Washington has not struck any new arms deals with Taiwan since President Barack Obama was sworn in at the start of the year, sparking concerns in Taipei that sales had been informally suspended.
Beijing opposes all U.S. arms sales to Taiwan and has called previous deals a sticking point in Sino-U.S. relations.
Tuesday, however, Washington's top diplomat in Taiwan said weapons sales would continue under Obama, although he declined to give specifics.
"The number (of Chinese missiles) continues to grow," Raymond Burghardt, chairman of the de facto U.S. embassy in Taipei, told a news conference.
Taiwan leaders say China has aimed 1,000 to 1,500 short-range and medium-range missiles at the island.
"It's a form of threat," Burghardt said. "That's the only way to look at it. Of course they should remove the missiles."
China has claimed sovereignty over self-ruled Taiwan since 1949, when Mao Zedong's forces won the Chinese civil war and Chiang Kai-shek's Nationalists fled to the island.
Beijing has vowed to bring Taiwan under its rule, by force if necessary.
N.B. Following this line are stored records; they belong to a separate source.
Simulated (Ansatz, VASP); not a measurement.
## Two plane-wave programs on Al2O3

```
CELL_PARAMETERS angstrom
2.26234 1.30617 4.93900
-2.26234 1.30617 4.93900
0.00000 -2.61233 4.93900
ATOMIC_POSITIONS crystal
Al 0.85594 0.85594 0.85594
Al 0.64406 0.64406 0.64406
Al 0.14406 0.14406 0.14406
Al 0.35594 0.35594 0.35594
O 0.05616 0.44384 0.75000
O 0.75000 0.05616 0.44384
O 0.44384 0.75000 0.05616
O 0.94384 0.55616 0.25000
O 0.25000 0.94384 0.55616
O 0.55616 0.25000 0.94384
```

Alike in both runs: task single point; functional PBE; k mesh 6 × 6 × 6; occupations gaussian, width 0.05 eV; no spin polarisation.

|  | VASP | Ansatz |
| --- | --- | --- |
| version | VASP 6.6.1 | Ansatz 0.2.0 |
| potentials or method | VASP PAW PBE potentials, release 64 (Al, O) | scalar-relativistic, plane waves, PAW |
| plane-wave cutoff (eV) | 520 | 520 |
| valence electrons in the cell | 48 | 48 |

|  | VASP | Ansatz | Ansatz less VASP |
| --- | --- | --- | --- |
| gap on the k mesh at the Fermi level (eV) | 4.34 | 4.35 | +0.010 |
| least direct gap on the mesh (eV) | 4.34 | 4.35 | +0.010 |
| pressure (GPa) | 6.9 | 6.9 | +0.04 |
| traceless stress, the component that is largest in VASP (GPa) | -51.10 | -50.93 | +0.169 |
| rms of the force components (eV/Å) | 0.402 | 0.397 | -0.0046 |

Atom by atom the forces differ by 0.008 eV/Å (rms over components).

Washington recognizes China diplomatically and is seeking to improve relations with the Asian economic powerhouse, but the U.S. is also Taiwan's closest informal ally and obliged by the 1979 Taiwan Relations Act to help with its defense.
Taiwan is seeking a $4.9 billion deal for 66 advanced F-16s to modernize its military. Burghardt said the request was being evaluated.